A top Chinese economic advisor has rejected foreign criticism about the way China has handled the economic slowdown in the country and said it was on course to grow at an average annual rate of 6.5 percent between 2015 and 2020.
“We have shifted from an external demand-driven economy to a domestic demand-driven economy. Domestic consumption is now the most important driver of our development,” former Vice Premier of China H.E. Zeng Peiyan said.
He made these comments about the world’s second largest economy in a keynote address he gave at the House of Lords on the opening day of the 2015 World Chinese Economic Summit on Tuesday.
He explained the focus of the Chinese economy had shifted from quantity to quality and efficiency as the number of middle-income Chinese was rapidly rising. That number is expected to reach 400-500 million by 2020 and the tertiary sector was also expanding. “We have shifted from subsistence consumption to high quality consumption and from a net importer of capital to a net exporter of capital,” he explained, speaking through an interpreter. “We aim to lift 70 million rural people out of poverty by the end of 2020 which will also boost consumption,” he added.
Whilst last year China received a record US$123 billion of FDI (foreign direct investment), its ODI (outbound direct investment) has now matched that figure.

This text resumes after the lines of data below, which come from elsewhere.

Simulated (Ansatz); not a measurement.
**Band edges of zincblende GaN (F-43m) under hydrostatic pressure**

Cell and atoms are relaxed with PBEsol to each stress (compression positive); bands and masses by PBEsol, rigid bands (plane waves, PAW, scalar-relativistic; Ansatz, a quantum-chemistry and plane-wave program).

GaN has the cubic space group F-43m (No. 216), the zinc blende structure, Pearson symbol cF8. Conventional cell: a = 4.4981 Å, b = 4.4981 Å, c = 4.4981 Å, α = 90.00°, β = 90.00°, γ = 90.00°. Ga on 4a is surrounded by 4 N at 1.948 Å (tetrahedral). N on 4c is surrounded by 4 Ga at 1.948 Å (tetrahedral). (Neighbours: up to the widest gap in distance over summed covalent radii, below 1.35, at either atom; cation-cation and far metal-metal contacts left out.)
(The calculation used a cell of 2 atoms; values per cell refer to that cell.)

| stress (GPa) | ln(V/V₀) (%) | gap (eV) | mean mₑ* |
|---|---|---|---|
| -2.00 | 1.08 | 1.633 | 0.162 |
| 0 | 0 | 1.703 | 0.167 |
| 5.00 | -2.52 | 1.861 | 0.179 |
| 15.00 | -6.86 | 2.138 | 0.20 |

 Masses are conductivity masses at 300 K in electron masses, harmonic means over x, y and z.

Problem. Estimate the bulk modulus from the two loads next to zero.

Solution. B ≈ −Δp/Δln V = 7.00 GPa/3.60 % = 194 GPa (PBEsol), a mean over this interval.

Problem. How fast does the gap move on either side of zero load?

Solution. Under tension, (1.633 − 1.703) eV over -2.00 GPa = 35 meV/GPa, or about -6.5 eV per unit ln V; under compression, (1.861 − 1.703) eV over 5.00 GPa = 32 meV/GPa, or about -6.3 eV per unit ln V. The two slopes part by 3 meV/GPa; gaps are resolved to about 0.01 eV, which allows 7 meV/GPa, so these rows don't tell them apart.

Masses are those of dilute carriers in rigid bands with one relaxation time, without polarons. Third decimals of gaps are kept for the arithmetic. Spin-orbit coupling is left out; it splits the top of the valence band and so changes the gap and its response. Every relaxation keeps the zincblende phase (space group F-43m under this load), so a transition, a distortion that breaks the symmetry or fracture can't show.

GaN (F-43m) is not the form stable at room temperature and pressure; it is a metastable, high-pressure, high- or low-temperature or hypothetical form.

“I have never seen a period in which the world has paid so much attention to China,” he continued. In the past the China story was businesses opportunities and growing markets, he said. But now people wanted to know what impact China would have on the rest of the world.
Mr Peiyan, who has first-hand experience of mapping out and implementing major policies in China from his time when he was in charge of economic affairs in the State Council of the People’s Republic of China, said the Chinese Government was aware of the concerns the outside world had about the country’s economic development. He said their concerns focused on two issues: firstly, whether the economy had passed its peak and whether it would have a hard or soft landing; and secondly whether China would change its strategy of opening up its economy and tighten its policies towards foreign investors. Economic reforms in China to open the country up to foreign investment and privatise state-controlled companies began in 1978 and have continued ever since.
But Mr Peiyan said China had no intention of “suppressing foreign investment.” On the contrary it planned to expand market access for the services sector.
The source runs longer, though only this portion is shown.